Register of Legal Entities (Brussels): 0699.936.657

CONVENING NOTICE TO ATTEND THE ANNUAL ORDINARY SHAREHOLDERS' MEETING

TO BE HELD ON 14 MAY 2020

The Board of Directors of Titan Cement International SA (the Company) invites the shareholders to attend the annual ordinary shareholders' meeting (the Meeting) to be held on Thursday, 14 May 2020 at 10.00 a.m. (CET) at the Landmark Hotel Nicosia, 98 Archbishop Makarios III Avenue, Nicosia, Cyprus.

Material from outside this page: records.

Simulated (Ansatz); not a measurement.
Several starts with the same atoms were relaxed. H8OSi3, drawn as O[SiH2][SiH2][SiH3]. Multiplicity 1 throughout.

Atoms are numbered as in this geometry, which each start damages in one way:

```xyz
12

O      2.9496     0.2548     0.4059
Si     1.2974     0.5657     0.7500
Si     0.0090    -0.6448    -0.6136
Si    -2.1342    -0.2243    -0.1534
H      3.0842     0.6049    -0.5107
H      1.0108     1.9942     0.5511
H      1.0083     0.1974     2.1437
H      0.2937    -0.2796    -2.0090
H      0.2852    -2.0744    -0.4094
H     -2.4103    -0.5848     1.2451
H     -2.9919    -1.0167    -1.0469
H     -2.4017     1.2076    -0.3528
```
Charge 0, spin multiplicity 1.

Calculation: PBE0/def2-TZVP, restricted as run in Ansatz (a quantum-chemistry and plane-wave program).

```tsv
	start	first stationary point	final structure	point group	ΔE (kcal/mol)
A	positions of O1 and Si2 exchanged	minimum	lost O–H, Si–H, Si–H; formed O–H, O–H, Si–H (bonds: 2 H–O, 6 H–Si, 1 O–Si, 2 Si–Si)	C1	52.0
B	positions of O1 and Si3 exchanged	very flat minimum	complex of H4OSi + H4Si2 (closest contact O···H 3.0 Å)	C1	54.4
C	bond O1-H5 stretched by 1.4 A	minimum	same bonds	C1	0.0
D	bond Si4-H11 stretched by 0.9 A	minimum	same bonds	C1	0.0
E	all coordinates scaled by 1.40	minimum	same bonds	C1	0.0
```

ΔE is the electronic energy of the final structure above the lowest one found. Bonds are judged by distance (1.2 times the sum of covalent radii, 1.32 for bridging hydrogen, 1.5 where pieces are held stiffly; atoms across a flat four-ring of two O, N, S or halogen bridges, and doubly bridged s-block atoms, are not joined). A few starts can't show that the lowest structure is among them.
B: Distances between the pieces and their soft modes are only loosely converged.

It is uncertain whether the measures imposed by the Belgian and Cypriot government, such as the ban on gathering and the obligation of social distancing, will still be in force on 14 May 2020, the date of the Meeting. For this reason, the Board of Directors urges the shareholders not to physically participate in the Meeting. Shareholders are requested:

  • to vote remotely before the Meeting in accordance with the procedure stated in this convocation letter or to give a proxy with their voting instructions to the company secretary; and
  • to exercise their right to ask questions in writing as further indicated below.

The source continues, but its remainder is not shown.